Project update 13 of 13
Today we are going to address an FAQ that has been asked a few times since launching the product: "is it possible to power CANFDuino off of 12 or 24 V power?". We have responded so far with: "Yes, using the prototyping space to add a regulator". This answer, while true, may not be so helpful. Here is a simple step-by-step guide that will walk you through the modification needed so you can power the CANFDuino off of 12-24 V without having to use the USB connection as the primary power source.
A voltage regulator is device that maintains a constant voltage level. It does this by adjusting the current flow in the circuit in response to changes in voltage, and in simple terms can be thought of as a "voltage converter". Voltage regulators can be either linear or switching devices, where switching devices are typically more efficient but may require more components, and linear devices are more simple but less efficient, as they require efficient heat dissipation when running under heavy load.
To keep things simple, we are going to use a linear regulator that will take our 12-24 V input and convert it into a stable 5 V power source for our CANFDuino. The part of choice for this modification will be the 7805 regulator which has been around forever, is very reliable, inexpensive, and comes in many packaging options.
Note: Please be aware that what follows is a modification that worked for us based upon the parts and setup we have here, your setup may not be exactly the same. Anytime you modify something, it comes with the risk of failure (including destroying the processor).
The 7805 really only needs 1-2 components to go with it, at most. These are typically input and output capacitors that are used to smooth out any voltage ripple coming from the input side of the regulator, as well as damp any high frequency noise that could disrupt our semiconductors that will rely on this 5 V power rail.
Above is a diagram showing the circuit we will add to the CANFDuino, which consists of the regulator, input capacitor and a blocking diode. The blocking diode is there to prevent reverse polarity from damaging the board, in layman’s terms this means switching the black and the red wires (which we have all done and so we always like to add this). We are omitting an output capacitor since the CANFDuino has this on the 5 V input side of the native 3.3 V regulator.

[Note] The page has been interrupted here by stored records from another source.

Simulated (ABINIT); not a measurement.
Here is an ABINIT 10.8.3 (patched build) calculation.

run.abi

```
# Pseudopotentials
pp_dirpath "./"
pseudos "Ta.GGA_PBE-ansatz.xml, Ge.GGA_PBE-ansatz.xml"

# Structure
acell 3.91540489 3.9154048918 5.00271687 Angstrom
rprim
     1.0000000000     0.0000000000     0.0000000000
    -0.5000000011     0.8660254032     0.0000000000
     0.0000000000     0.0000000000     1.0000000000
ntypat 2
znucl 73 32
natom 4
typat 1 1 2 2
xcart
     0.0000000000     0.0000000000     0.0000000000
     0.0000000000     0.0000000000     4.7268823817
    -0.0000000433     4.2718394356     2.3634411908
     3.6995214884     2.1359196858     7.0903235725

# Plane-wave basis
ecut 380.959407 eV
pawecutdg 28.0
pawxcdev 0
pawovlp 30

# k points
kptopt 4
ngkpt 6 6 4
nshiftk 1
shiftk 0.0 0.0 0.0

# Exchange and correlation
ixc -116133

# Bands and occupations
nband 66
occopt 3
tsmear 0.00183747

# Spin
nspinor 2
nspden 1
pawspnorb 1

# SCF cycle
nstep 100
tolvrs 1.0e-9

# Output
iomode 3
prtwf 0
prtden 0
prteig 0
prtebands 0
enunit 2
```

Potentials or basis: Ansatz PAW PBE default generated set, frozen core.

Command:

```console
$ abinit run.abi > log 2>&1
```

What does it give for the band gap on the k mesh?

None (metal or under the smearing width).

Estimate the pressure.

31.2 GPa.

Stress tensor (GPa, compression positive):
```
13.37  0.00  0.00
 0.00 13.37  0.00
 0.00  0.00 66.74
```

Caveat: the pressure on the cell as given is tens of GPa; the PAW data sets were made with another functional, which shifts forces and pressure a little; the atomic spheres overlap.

This is pretty simple step, go to Mouser and add the components that seem to be the best package you are comfortable working with and will fit into your prototyping space. Since the CANFDuino supports SMT and through-hole components, and we had them laying around, we used a mix of through-hole and SMT for this circuit.
As you solder your parts on the CANFDuino, there is one critical step that we would encourage you to stop short of: do not solder the output of the regulator to the 5 V area of CANFDuino until you have built and tested the circuit. That is, build and test the circuit "in isolation" from the rest of the CANFDuino to prevent damage. When you are confident in your build, then make the final connection to the CANFDuino’s 5 V area (we advise this for all mods).
Above is a photo of our fully built mod (after tested and final output connected to 5 V). You can see we are using the breakout connections to the terminal blocks for ease of wiring to our 12-24 V input (red - positive input, green - negative input). Also note there is a tiny cap on the SMT pads that has wires run underneath, and we flipped the regulator for ease of wiring mounting and soldering which also flips the orientation of the input and output pins from the diagram.
Once you have soldered all components in place, and made the power connections to the terminal block, it’s time to test. This is simple, connect your 12-24 V source to the terminal block wiring and then with a DMM check the output terminal pin, it should be at 5 V. If you have a good output of the regulator go ahead and now power down the circuit and solder the pin to the 5 V area. If you do not have 5 V, review your circuit design, pinout of the regulator and components, and check the integrity of your solder connections. Once corrected, try it all again until you succeed.
With the regulator output soldered to the 5 V area, remove the boot jumper if installed, turn the 12-24 V power back on. You should see the blinking of the orange GPLED as the bootloader is entered. From here, you are now able to have your CANFDuino permanently powered from the 12 V input while connecting USB whenever you like to program the unit or, sniff bus traffic. You can even combine this modification with our Bluetooth modification to leave the CANFDuino wired in to a vehicle and connect wirelessly!